Just a reminder: Once we complete the work of adding type units to the merged debug_names index, foreign type unit entries will need (and have) DW_IDX_compile_unit values, even in the case without .dwp files, and will need to be handled properly. So that should be kept in mind while implementing this.

@clayborg
Copy link
Collaborator Author

My previous message reflected my confusion about the usefulness about the DW_IDX_cu+DW_IDX_tu combo. Let me try to start over.

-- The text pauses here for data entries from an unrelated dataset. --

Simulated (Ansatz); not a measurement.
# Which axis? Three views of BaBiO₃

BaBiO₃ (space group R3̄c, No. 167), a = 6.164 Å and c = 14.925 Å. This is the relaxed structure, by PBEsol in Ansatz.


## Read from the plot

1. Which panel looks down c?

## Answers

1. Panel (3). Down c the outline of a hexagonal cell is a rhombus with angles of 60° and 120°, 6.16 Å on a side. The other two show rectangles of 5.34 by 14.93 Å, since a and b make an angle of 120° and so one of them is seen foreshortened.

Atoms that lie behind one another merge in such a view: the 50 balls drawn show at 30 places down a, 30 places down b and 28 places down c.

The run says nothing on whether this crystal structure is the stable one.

The thing I don't like about this patch is the duplication between getForeignTUSkeletonCUOffset (the new function) and getCUOffset (the existing function). Since the duplication is motivated by undesirable behavior (result) of the existing function in some cases, this got me thinking if there's a way to define a single function in a way that will be usable in all scenarios (and still have a consistent easy-to-understand definition).

To see if that's possible, let's consider the possible cases (I'm putting cases with DW_IDX_tu first, as those are the interesting ones here):

  1. A single-CU index, DW_IDX_cu not present, DW_IDX_tu present
  2. A multi-CU index, DW_IDX_cu and DW_IDX_tu present

These two definitely are the most common (of those including type units) ones, but we can also have:

  1. A single-CU index, DW_IDX_cu and DW_IDX_tu present
  2. A multi-CU index, DW_IDX_cu not present, DW_IDX_tu present

For completeness, we can also have the cases without type units. I will include only include one here, as I think the others are obvious:

  1. A single-CU index, DW_IDX_cu and DW_IDX_tu not present

Now that we have that, what are the possible getCUOffset? I can think of three:

a) "return the value of DW_IDX_cu. Period." If an explicit value is not present return nothing. I don't think anyone wants this, but I'm mentioning it for completeness. With this definition, the function should return the cu offset only in the second and third cases (NYYNN)
b) "return the DW_IDX_cu value, or the single CU from the index." Let's call this the "raw" version. With this definition, I think this function should return the cu offset in all cases except the fourth (that one is impossible to resolve): YYYNY
c) "return the DW_IDX_cu value, only if the entry describes a DIE within that CU." Let's call this the "semantic" version. I believe a function with this definition should not return a CU offset only in the last case: NNNNY

Now, the problem I see is that the current implementation of getCUOffset is neither of these options. If an entry has an (explicit) DW_IDX_cu, it will always return it (even if it also contains DW_IDX_tu). However, an implicit CU will only be returned if DW_IDX_tu is not present. I.e, this function does a NYNNY.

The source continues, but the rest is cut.